Thursday, Dec. 26, 2019 @ 12:34 am
Before and After



Last year I woke on Christmas with an aching heart. I lay on the couch in front of the woodstove, in that old wooden home in the mountains, and I told him about my sadness, about my wish to be with my family. A melancholy longing. Snow falling outside.

“Why are you doing this? You are wrecking Christmas.”

I hugged myself more tightly and cried. I crawled into my bed in the attic and pulled the covers over myself, protecting my tender heart.

He followed me upstairs. Yelled at me.

The turkey sat on the counter, pale and cool, waiting to be stuffed.

Later, I came downstairs.

I don’t remember the next sequence of events, but I ended up sitting in the car in the driveway. Calling my mother. Crying.

“I want to be there, with you. I don’t want to be here. Everything is broken.” I cried some more. “I just want to come home.”

He made the turkey. We silently made the side dishes, working together in the kitchen seamlessly. Years of practicing the kitchen ballet.

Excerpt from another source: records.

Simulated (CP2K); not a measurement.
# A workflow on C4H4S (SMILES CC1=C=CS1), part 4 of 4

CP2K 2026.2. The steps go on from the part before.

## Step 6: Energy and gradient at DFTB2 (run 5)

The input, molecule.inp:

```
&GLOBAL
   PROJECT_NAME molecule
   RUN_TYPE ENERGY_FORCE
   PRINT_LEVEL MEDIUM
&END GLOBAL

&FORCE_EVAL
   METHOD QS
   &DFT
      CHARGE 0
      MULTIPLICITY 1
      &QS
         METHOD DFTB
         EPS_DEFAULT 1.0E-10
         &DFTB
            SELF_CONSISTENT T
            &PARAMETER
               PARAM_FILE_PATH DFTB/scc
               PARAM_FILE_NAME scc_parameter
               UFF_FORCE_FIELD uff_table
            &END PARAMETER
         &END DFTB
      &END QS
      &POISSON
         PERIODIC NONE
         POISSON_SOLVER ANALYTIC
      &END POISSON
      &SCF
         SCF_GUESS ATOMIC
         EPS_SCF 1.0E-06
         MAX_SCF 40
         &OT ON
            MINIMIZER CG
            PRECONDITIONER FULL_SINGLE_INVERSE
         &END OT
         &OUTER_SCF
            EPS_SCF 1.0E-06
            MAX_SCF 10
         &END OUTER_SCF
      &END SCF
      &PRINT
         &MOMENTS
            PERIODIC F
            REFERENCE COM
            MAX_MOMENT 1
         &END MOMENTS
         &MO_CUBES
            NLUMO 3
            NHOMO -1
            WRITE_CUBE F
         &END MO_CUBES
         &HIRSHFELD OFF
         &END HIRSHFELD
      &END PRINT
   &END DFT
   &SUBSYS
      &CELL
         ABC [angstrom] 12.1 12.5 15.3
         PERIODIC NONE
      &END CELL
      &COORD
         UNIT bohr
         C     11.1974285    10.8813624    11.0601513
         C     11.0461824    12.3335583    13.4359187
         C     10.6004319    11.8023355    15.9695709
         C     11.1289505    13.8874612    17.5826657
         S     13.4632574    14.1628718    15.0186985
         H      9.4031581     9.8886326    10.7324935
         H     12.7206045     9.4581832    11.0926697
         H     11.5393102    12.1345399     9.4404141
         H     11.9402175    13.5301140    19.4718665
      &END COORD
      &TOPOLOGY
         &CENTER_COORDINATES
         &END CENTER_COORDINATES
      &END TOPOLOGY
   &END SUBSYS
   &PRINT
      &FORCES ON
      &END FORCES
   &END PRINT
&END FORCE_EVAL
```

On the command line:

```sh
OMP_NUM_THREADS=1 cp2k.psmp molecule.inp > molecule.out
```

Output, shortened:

A photo with forced smiles, the tree shimmering in the background.

I wasn’t hungry.

The death throes of a relationship. The longing for something better. The emotional gridlock. Unable to meet each other’s needs. Pretending that everything is fine.

I never wrote about that day. It hurt too much. It still hurts to think about it, the sadness of feeling interminably alone on Christmas. Of desperately wishing for a warm, loving hug.

This year.

I wake up in his arms. He kisses my cheek and brings me coffee in bed. I don antlers and bring my smile into the living room and say good morning to his mother. Open gifts and laugh and watch him open his gifts from me. He calls his brothers and nieces and nephews and proudly introduces me and shows off the gifts that I made for him.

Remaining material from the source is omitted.